Ravi Bansal, J.B.
"You know, the most difficult aspect of the dissertation exercise is to come up with a suitable topic. What makes it hard is that it should be both interesting and doable in some finite time, i.e. one or two years --- this is difficult for most students. Of course you can get great ideas reading articles, that can happen, but I think something that really helps the process is to go to seminars and listen to the interactions between faculty, the speaker and other participants. Listen to the questions that are being asked, because in those questions are topics for future dissertations"
What is your research focus?
I work on a wide range of issues in financial economics. An important theme of my research, as typified by my Long-Run Risks model, is about aggregate economic risks and their impact on financial markets in determining equity prices, bond prices, and exchange rates. More specifically, I am interested in questions regarding risks that determine the equity premium, term-structure of interest rates, and the expected returns of various macro-trading strategies.
I have two additional research themes that are also central to my interests, credit market liquidity and climate change and finance. My research on liquidity concerns itself with issues about optimal policies regarding government debt and short-term private debt, particularly in high-volatility environments. The research on climate change explores how climate change can impact long-term growth and risk in capital markets.
You gave an elective at EDHEC on long run risks. Can you tell us more about the objectives of the course and about long run risks in general?
The course covered general equilibrium consumption-based asset pricing models which provide the basis for new thinking about the equity premium, the risk-free rate, and a number of central puzzles in finance, such as asset price volatility, the large differences in returns in the cross-section of assets e.g., between value and growth stocks, and the term structure of interest rates.

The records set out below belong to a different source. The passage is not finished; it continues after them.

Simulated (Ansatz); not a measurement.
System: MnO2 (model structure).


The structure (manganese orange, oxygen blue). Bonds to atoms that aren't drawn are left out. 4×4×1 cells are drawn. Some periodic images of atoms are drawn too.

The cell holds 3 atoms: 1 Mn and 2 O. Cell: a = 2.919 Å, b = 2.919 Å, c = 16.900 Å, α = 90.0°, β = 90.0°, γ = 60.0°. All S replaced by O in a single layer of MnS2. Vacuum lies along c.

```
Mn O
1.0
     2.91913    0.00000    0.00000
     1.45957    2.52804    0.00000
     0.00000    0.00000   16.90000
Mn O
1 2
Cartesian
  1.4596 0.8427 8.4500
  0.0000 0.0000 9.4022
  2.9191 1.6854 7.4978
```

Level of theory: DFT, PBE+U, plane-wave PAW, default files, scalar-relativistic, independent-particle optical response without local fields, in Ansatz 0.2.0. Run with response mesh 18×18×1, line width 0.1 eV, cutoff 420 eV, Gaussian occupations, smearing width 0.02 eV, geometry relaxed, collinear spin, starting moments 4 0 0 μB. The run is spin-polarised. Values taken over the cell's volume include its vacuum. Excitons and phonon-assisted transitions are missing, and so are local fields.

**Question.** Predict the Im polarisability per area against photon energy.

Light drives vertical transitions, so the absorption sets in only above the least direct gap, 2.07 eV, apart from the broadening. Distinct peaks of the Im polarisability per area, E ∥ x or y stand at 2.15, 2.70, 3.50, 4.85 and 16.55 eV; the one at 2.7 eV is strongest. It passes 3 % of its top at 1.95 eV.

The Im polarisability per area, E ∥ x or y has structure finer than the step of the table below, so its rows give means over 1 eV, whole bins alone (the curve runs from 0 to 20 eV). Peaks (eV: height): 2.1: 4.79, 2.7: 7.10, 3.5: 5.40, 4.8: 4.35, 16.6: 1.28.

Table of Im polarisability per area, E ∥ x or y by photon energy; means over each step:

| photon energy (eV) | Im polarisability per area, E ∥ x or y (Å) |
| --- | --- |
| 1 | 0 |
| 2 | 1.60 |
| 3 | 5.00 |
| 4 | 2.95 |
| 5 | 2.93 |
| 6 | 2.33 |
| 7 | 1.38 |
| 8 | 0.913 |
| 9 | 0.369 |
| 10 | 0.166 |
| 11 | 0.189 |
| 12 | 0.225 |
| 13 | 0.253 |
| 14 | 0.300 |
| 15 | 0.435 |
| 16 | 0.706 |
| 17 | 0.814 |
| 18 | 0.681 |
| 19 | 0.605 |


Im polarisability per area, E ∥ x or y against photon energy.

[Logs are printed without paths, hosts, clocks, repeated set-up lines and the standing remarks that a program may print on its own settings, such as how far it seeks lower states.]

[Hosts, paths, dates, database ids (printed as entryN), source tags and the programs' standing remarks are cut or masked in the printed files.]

The course focused on my Long-Run Risks model; the central idea of this model is that concerns about long term economic growth and uncertainty in the economy drive a wide range of issues in capital markets. Armed with this kind of model, you can explain why there is a large equity premium, why there are large fluctuations in asset prices, why bond risk premiums are low and predictable, why the yield curve is upward sloping and how these will respond to changing uncertainty and changing growth rates. In all one can explain a wide range of economic and capital market phenomena with this model.
The model includes investors who have a preference for early resolution of uncertainty in the presence of long-run risks; it’s a very convenient and easy model to work with as it offers tractable analytical solutions. The model changes the focus of the existing research from short-run risks to the role of long-run risks in capital markets. A series of my papers laid down the model and provided the empirical evidence to support the long-run risks channel.
Does this fit with your work on climate change as well?
In some sense, it does. My work on climate change is still very much a work in progress.
The idea is to look at how climate change and change in temperatures, which operate at very low frequencies, interact with economic growth; in other words to think about climate as a source of risk for the long-term growth in the economy, and therefore, financial markets.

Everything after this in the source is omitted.